After the beautiful candlelight ceremony last night, I found myself tossing and turning until 2:00 in the morning. I decided to get up and not fight it anymore. I was remembering Brandon and all the pictures of the lost loved ones we had honored. Then my overactive, stimulated mind thought of baseball. You might ask why, in the middle of winter, I was thinking of baseball and not hockey or football.
It might be that I’m already looking forward to spring, but I think baseball was on my mind because I feel there can be some similarities to how it mirrors life. Let me explain.
When we start our lives, we go into what is the equivalent of spring training. We learn about the different positions life can offer. We learn how to hit, to throw, and about the rules of the game. As a baseball player learns from the old pros on the team, we in life (if we are smart) learn from our parents and grandparents. I realize that most of us come away from this process saying, “No way am I going to make the same mistakes that they did,” but I think this is part of the exuberance of youth, and once spring training is over and we get into the game, these thoughts begin to change.
The length of spring training is different for all of us. For most, it ends when we graduate from high school, go off to college, or get married. Eventually, we join the big game, and we find that the learning continues. We learn about our teammates, opposing players, and where the game is going to be played. Most of the time we find that the position we trained for is not the one we end up playing. In fact, we find out that as we go through the game of life, we may play many different positions. Sometimes we find ourselves sitting on the bench because of injuries and wondering, “What am I doing here?” We don’t even know how many hits, errors, or runs we’ve had, or how long the game is going to be.

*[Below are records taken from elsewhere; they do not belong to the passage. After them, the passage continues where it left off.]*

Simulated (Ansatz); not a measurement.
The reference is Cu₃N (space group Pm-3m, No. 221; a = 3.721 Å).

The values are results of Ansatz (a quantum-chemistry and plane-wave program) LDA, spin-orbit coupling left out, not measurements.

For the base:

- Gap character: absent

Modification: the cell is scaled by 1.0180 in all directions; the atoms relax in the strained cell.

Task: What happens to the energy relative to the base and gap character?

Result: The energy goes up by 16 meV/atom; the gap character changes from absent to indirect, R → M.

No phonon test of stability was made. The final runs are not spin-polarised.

In my case, I started the first inning and got well into the game just being fat, dumb, and happy. I had some hits, scored a few runs, and definitely made some errors. Then four years ago, or somewhere in the middle inning of the game, it all changed. It was at that time that I was faced with nine pitches and three strikeouts; the last due to a curveball. The death of my son Brandon changed the whole makeup of the game. The rules changed, and I found myself going back into training.
I woke up and found that the inning was over and a new one was about to begin. I found that I had to re-lace my spikes even tighter, and that pounding my glove may have formed a new pocket, but it hurt my hand. I could have chosen to get a new glove or new shoes, and for some people, that is the way to stay in the game. But I found comfort in a glove and shoes that were well worn. I found that I may have been knocked out of that inning, but the game was still going on and I had to learn the new rules, I had to try to get more hits and score more runs. The errors are another issue.
Although the game is still going on, I do not know what the score is or what inning I’m in. Like when I was hit by a foul ball in high school, I now know that I’m better at keeping the scorebook than backing away from a sweeping curve. So now in the later innings of life, I keep the bench warm, my laces tight, my glove next to me, and my pencil sharp. As a scorekeeper, I’ve tried to use the eraser to wipe out that one really horrible inning, but the home plate umpire keeps reminding me that he is the one who controls the game. He reminds me that he will decide when the game is over, who’s out, or if we play extra innings. In the meantime, I’m ready to go in to pinch-hit, to be the pro. I know that my other children have already said that they are not going to make the mistakes that Dad did. They have had the same bad inning in their game that I have had with Brandon’s death, but that is where the similarities in our games end. My hope is that I will be able to be there for my grandchildren and give them the opportunity to say, “I’m not going to make the same mistakes that Grandpa did.”
Baseball is a great game, while the game of life leaves a lot to be desired.
In baseball, there are very few perfect games, very few no-hitters. The same thing is true for life. We know that our perfect game was spoiled by the death of a loved one. We have had one bad inning, but the game still goes on to give us many more opportunities to score in future innings.